Saturday, November 3, 2007

UnAmerican

In the lunch room yesterday one of my colleagues corrected herself after using the word "Americans" to refer to well, some Americans. She then changed it to North American. There is something that borders (pardon the pun) on silliness about this whole thing.

First of all, the idea that using American is somehow inaccurate or elitist just plain ignores the facts. I am a citizen of the United States of America. No other country uses America in its official name that I am aware of. It is not Canada of America, Brazil of America or Mexico of America. Latin America is not a country.

Second, her correction was no correction at all. If citizens of the US were to start calling themselves North Americans, the Canadians could then object.

Third, do the people in Mexico really want to think of themselves as Americans when the Iranians or Saudis pile into their streets chanting "Death to America" or the Europeans march with their signs condemning those awful "Americans"? I think not.

Fourth, it is too late. If somebody wanted to start complaining about this they should have started hundreds of years ago.

Fifth, it is strange to see Americans self-flagellating over this when they rarely offer a reasonable alternative. USAer? United Stateser? USEse?

Sixth, if other Latin American countries want to use American, let them have at it. When I use "American" it is not done with any sort of exclusivity in attitude. I do mean citizens of the USA. But if others want to use it, who is going to stop them?

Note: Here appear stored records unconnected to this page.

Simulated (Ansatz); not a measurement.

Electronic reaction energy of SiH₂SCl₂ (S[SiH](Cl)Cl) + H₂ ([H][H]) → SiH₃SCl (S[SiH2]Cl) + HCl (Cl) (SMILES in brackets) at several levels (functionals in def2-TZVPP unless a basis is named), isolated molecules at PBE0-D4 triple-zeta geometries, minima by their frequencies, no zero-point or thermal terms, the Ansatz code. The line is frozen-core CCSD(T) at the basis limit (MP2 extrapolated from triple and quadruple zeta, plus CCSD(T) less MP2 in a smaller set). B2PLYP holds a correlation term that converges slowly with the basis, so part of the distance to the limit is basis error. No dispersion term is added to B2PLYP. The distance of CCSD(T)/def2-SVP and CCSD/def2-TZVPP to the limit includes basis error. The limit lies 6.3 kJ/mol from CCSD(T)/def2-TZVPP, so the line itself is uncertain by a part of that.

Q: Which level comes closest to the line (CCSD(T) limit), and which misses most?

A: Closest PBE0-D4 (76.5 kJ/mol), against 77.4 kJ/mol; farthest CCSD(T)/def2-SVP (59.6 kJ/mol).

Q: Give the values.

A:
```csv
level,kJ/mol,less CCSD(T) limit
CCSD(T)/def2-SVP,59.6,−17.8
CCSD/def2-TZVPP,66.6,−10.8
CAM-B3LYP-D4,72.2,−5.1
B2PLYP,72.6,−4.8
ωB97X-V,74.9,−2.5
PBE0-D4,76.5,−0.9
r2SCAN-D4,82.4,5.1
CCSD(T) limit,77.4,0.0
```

Seventh, This has been tried numerous times before and it has failed every time.

1 comment:

Christopher said...

So is "American" unamerican?

I was taught in high school that the Spanish call us "los estados unidenses". I googled up the phrase and found that some Spanish-speaking persons are indeed calling us that or los estadounidenses -- in effect, "United Statesers." It doesn't work smoothly in English.

But your point stands. "American" is not only what we typically call ourselves, but what many in the world call us.

Without a good reason and a reasonable alternative, our inventing a new term would be merely quixotic.